In contrast, Makinson & d'Apice partner Bill d'Apice isn't too concerned about the ATO's involvement. "The ATO play the role of regulator at the moment and they do a pretty good job," says d'Apice. "They're pretty impartial about it. A lot of people might think the tax office is just about getting extra revenue, but they're pretty good about it."
In response to the perceived conflict of interest, the Government has revealed that the ATO will immediately begin structurally separating its role of determining charitable status from its role of administering tax concessions for the new commission.
According to a 2011 survey by Makinson & d'Apice Lawyers on the NFP legal landscape, Australian Not-for-Profits Speak, 58 per cent of respondents believe the creation of a national regulator is a positive step.

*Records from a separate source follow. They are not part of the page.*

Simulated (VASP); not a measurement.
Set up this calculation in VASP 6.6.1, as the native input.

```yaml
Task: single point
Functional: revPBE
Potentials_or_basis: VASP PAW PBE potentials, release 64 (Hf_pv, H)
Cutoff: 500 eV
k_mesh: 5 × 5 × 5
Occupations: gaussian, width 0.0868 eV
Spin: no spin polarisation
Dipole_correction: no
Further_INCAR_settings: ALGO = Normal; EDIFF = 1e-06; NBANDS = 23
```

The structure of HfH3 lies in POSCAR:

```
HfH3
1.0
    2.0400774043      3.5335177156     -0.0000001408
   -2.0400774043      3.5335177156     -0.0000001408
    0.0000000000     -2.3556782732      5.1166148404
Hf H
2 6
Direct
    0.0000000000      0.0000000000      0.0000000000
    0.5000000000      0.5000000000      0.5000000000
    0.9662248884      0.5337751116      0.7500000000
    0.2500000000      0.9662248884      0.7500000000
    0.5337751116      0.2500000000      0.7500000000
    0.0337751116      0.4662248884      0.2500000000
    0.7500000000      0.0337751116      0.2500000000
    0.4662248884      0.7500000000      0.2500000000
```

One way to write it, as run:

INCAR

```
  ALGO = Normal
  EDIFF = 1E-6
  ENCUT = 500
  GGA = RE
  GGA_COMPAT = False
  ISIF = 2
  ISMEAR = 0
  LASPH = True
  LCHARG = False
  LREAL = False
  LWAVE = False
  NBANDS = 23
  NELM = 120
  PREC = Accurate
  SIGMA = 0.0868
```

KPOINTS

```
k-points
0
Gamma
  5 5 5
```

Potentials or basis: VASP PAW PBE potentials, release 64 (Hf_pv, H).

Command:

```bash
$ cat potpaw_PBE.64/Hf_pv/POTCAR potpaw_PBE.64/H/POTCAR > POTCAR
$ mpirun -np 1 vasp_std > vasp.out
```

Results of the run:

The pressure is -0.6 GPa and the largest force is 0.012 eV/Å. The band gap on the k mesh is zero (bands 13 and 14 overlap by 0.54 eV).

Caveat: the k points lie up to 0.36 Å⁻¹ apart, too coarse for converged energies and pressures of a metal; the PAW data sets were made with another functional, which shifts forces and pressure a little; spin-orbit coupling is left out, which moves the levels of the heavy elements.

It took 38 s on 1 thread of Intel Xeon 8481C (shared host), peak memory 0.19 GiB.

"I think it's a fantastic idea. The sector has been crying out for something like this for some time," says Fittler. "It appears to be a stand-alone body, which I think is important. But it's being very ambitious... If you include all the unincorporated not-for-profits out there, we're talking around 700,000 to 800,000 organisations. So it has its work cut out for it before it even starts."
Although the proposed commission has received support from the sector, some industry members are not yet convinced it will provide the regulatory relief needed. D'Apice agrees that the sector has been looking for a unified approach from the Government for some time, but he is concerned that the commission will only add to the administrative burden of charities.
"As far as I'm concerned, the jury is out as to whether the commission is a good thing or not. The Government is committed to doing it, so it's going to happen. We've just got to get ourselves ready for it"
Bill d'Apice, partner, Makinson & d'Apice Lawyers
"As far as I'm concerned, the jury is out as to whether the commission is a good thing or not. The Government is committed to doing it, so it's going to happen. We've just got to get ourselves ready for it," he says.
The "report once, use often" model of reporting for charities, introduced as part of the Government's move towards national co-ordination, has been welcomed by the sector, which struggles with duplication and arduous compliance requirements.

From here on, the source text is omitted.